When a metal object is excavated, the salts, mainly chloride ions, present in these corrosion layers and sometimes even in the centre of objects will  naturally react with the humidity in the air (hydrogen in particular) to form hydrochloric acid (HCl). This phenomenon is natural and self-sustaining and, if nothing is done, will cause the metal to be ruined, that is, the self-destruction of the object and the permanent loss of all the technical, historical, and epistemological information that its surface contains. It is thus critical and vital, as soon as an object is removed from its excavation environment to extract these salts: this id known as the stabilisation phase (of the corrosion).

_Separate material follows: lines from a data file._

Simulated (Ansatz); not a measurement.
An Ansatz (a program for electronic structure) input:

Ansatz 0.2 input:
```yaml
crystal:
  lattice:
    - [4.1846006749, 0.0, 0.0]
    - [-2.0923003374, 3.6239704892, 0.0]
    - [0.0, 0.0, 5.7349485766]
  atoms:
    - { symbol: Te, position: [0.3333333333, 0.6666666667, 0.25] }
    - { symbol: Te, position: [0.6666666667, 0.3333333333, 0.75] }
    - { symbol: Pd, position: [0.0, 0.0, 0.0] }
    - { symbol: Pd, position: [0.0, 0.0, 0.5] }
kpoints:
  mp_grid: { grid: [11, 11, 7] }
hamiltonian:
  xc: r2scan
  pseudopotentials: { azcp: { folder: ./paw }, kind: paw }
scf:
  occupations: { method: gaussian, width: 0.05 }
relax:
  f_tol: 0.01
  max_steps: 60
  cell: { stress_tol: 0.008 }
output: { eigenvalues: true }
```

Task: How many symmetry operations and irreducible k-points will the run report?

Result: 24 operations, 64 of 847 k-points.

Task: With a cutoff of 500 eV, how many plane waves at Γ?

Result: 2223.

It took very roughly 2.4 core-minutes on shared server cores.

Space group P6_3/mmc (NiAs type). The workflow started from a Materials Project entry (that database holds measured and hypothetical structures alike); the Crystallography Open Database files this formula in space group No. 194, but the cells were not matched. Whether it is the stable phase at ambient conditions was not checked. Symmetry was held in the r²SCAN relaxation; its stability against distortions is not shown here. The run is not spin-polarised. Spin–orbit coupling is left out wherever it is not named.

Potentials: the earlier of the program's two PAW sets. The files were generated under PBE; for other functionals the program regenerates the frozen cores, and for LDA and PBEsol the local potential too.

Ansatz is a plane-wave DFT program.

The longest stage of the treatment process, stabilisation consists of rendering the surface of the object stable with respect to its new environment. For metallic materials, it is also called dechlorination. The objective is to extract the salts on the surface of the object accumulated during the centuries of burial in different environments (soils, freshwater, brackish water or seawater). This is considered a ‘passive’ step because the stabilisation treatments utilised today for metals consist of immersing the objects in a chemical solution (usually a basic solution, NaOH). Despite the effective stabilisation of the object (the rate of chloride ions extracted is estimated at 90%), the major disadvantage of this treatment method is its duration, since depending on the nature of the object and its burial environment (freshwater, terrestrial, seawater), it can take from several months to a few years (three years maximum for cast iron objects taken from seawater); this time period represents 95% of the total treatment time of the object.

Conventional methods

Stabilisation can be achieved by conventional methods such as localised electrochemical techniques (silver oxide, aluminium foil or localised electrolysis), electrochemical techniques in complete immersion in a stabilisation bath (electrolysis) or chemical baths.

Treatment of a group of copper alloy objects by immersion in a sodium bath.

Example of stabilisation treatment by local electrolysis on a copper alloy object

Innovative method using subcritical fluids

Installation for the stabilisation of archaeological artefacts in a subcritical fluids reactor.
This new method consists of stabilising objects by placing them in a flow of heated soda under pressure. It reduced the time required for treatment by approximately 30 times and drastically reduces the amount of water and chemicals required for treatment.
It only takes a few days to completely stabilise an object, without compromising the physical integrity of the materials or losing any archaeological information.

Installation for the stabilisation of archaeological artefacts in a subcritical fluids reactor

This stabilisation accelerator, the sole in Europe, was designed, built and developed by our laboratory based on the original model developed during Philippe de Viviés work at the Clemson University’s Warren Lasch Conservation Center in the United States.

Ten years of research in our laboratory has proven that this method:

  • Is highly efficient in the extraction of chlorides (an object requiring nine months for stabilisation by conventional methods can be treated in only eight to ten days),
  • Ensures the long-term durability of the object,
  • Is excellent for preserving archaeological information, even on very fragile objects that would not normally tolerate conventional alkaline sulphite baths.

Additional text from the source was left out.